But how much did an influx of new cases on university campuses contribute to this problem? And what does it tell us about the robustness of data - and government strategy?
How was the story first uncovered?
News broke late on Saturday evening about the scale of uncounted positive test results in England. This followed an announcement that technical problems had caused a delay in publishing cases, on the government’s website (as below).
The figures involved were first quoted as being around 12,000 - but we understand could now be as many as 20,000.
What caused the issue?
It emerged that test data had been stored on an Excel spreadsheet and over capacity had caused it to crash. Matt Hancock explained, in the House of Commons, that there had also been a problem with ‘coordination of data in the system’.
What does the missing data tell us?
Analysts have been raking through the additional data, since it was released, and a number of key points have emerged.
Many of the missing results seem to come from the North, North West, North East and Midlands. These include wider regions where a range of local lockdowns have already been put in place. Early analyses also seem to draw some strong links to universities.
Looking at the table below, of the highest number, and largest rises in cases in the UK, a correlation is clear. Manchester University, in the city, and which tops both lists, recently confirmed 824 students and 18 staff had tested positive. And Manchester Metropolitan (much in the news recently due to lockdowns), has had more than 1,700 students self-isolating in halls of residence.
Derry, which has seen the second largest rise, may be unaffected by the loss of data. But did recently open a mobile testing site on campus, due to concerns about rising cases. And Liverpool University (close to the top in both categories) had already reported 87 cases by 23 September.
Newcastle, which appears in both lists above, confirmed 770 positive tests at Northumbria University and 94 at Newcastle University. The city is, of course, already under local lockdown measures.

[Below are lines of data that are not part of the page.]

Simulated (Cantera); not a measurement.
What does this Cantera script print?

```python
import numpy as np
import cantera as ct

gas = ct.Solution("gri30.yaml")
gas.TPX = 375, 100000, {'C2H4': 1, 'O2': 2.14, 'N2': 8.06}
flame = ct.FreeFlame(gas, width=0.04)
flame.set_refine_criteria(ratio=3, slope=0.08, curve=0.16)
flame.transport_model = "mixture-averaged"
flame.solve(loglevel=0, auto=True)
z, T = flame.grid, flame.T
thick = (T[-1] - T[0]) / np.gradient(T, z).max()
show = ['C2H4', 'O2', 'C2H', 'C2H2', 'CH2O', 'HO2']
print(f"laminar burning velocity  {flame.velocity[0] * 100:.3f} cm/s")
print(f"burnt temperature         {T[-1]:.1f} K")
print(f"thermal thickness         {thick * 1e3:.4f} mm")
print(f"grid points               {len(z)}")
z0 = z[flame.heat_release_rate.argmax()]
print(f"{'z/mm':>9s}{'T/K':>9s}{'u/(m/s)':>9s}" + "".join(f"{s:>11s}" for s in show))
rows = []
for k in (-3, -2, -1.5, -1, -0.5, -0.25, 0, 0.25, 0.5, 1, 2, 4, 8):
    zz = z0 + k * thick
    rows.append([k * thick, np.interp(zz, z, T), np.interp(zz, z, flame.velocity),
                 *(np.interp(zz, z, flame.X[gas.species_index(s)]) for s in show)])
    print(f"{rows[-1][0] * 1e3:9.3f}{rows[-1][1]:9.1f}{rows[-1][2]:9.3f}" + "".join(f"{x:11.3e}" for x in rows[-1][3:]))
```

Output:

Areas not currently subject to lockdown in England
A ‘stand out’ in this group is Nottingham, which was not previously an area of concern. The city has shown the largest increase of any not currently subject to local lockdown.
Another place of note is Sheffield, where the highest new numbers are also found in these areas. This comes as the University of Sheffield has reported a spike of almost 500 cases - and Sheffield Hallam 370. Concern is so high there that it has now been suggested all teaching is delivered online.
The worst hit part of the city appears to be Endcliffe and Ranmoor. This is a suburb which contains large numbers of purpose built student accommodation blocks.
Away from the North, but again in the top three, Exeter’s cases also follow this pattern - with cases directly centred around the city’s university.
Did increased testing crash the system?
It’s interesting to note that Liverpool, Nottingham and Exeter (along with Oxford,, Falmouth, Cardiff, Birmingham and East Anglia) are all running their own testing programmes. And so may be picking up quite a few asymptomatic test results. But this, in combination with on site services outsourced to a range of different private providers, certainly provides a fractured picture. Perhaps the pressure of all the additional testing, coupled with a complex set up has contributed to the problem.
There could also be cross-over with testing delays and backlogs more broadly in these areas. And a degree of catch up taking place. Certainly there is worrying activity beyond university cities and student areas, which also needs to be looked into.
What is clear is that the systems uncovered at the centre of this crisis don’t provide confidence in current data credibility. And government policy on encouraging students back to campus, as well as the outsourcing of contracts hasn’t helped.
The upcoming days will uncover more about what is behind these system failures. And how much has been caused by creating university related ‘hotspots’. What does already seem clear is how creaky our current test and trace programme really is right now. Which is worrying as we head into what could be a very difficult winter.